On Wednesday, Senator Richard Blumenthal reacted to President Trump's suggestion that we should arm teachers, claiming that the idea is "absolutely abhorrent. It's an anathema."
“That idea of concealed carry is absolutely abhorrent. It is an anathema," said the Senator, according to Breitbart. "As the Sandy Hook parent, I believe Nicole Hockley, whom I know well, told him, we need to prevent these shootings by getting guns out of the hands of dangerous people. The president has to do more than listen and more than talk about guns. Now is the time for action.”
Similarly, Doug Jones anticipated Trump's proposal by claiming on Tuesday that arming teachers is the "dumbest idea he has ever heard," according to The Hill.

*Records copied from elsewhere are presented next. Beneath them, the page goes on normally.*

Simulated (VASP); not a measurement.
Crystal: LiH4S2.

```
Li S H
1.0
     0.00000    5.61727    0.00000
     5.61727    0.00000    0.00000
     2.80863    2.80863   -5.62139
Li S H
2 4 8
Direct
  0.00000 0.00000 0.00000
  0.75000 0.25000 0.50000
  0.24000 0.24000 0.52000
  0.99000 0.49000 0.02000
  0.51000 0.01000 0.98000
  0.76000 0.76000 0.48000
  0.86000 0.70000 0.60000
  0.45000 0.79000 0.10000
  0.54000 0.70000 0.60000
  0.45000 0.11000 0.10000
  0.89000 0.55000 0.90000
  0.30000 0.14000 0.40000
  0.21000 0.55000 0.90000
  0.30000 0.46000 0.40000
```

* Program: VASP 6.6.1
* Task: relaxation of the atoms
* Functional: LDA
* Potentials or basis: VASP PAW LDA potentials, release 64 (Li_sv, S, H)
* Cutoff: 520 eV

On Wednesday, President Trump suggested that relying only on police officers to respond to a school shooting is imprudent. It has been reported that the average police response time ranges from five to eight minutes, whereas school shootings usually only last for three. As a result, many have suggested that teachers be armed.
"So let’s say you had 20 percent of your teaching force, because that’s pretty much the number. If you had a teacher who was adept at firearms they could very well end the attack very quickly.”
Trump continued, “I think a lot of people are going to be opposed to it, I think a lot of people are going to like it. You can’t have 100 security guards in Stoneman Douglas — that's a big school. That would be a situation that is being discussed by a lot of people. You’d have a lot of people that would be armed; they would be ready. They’re professionals; they may be Marines that left the Marines, left the army, left the airforce and they’re very adept at doing that."
The comment came during a White House listening session, where students and parents affected by the school shooting requested that Trump do something in order to prevent future attacks from occurring in the future.
Hunter Pollack, one of Meadow Pollack's brothers, agreed with President Trump, according to CNN.
"I'm not here to debate, but I lost my sister," he said. "And like Mr. President said, if you could find 20b of maybe retired law enforcement officers or a teacher who could go through discreet training to carry a firearm around his waist, it could've been a very different situation. We need more security, we need more firearms on campus, we need better background checks, and we need to study more on mental health."
Fred Abt, the father of Parkland shooting survivor Carson Abt, claimed that he had discussed with Education Secretary Betsy DeVos over lunch that he too thinks it would be a good idea to have more firearms on school campuses.
"One possible solution, which may not be very popular, would be to have people in the school, teachers, administrators who have volunteered to have a firearm safely locked in the classroom who are given training throughout the year," he said. "There are plenty of teachers who are already licensed to carry firearms, have them raise their hands to volunteer for the training, and when something like this starts, the first responders are already on campus."
Of course, others disagreed with Trump's approach. Nicole Hockley, who had a six-year-old son killed in the 2012 Sandy Hook elementary school shooting, claims that she doesn't think more firearms on campus is the solution.
Trump reiterated that he doesn't want more people to go through the pain that family and friends of the loved ones killed are going through.
"We don't want others to go through the kind of pain you have gone through," Trump said. "It wouldn't be right."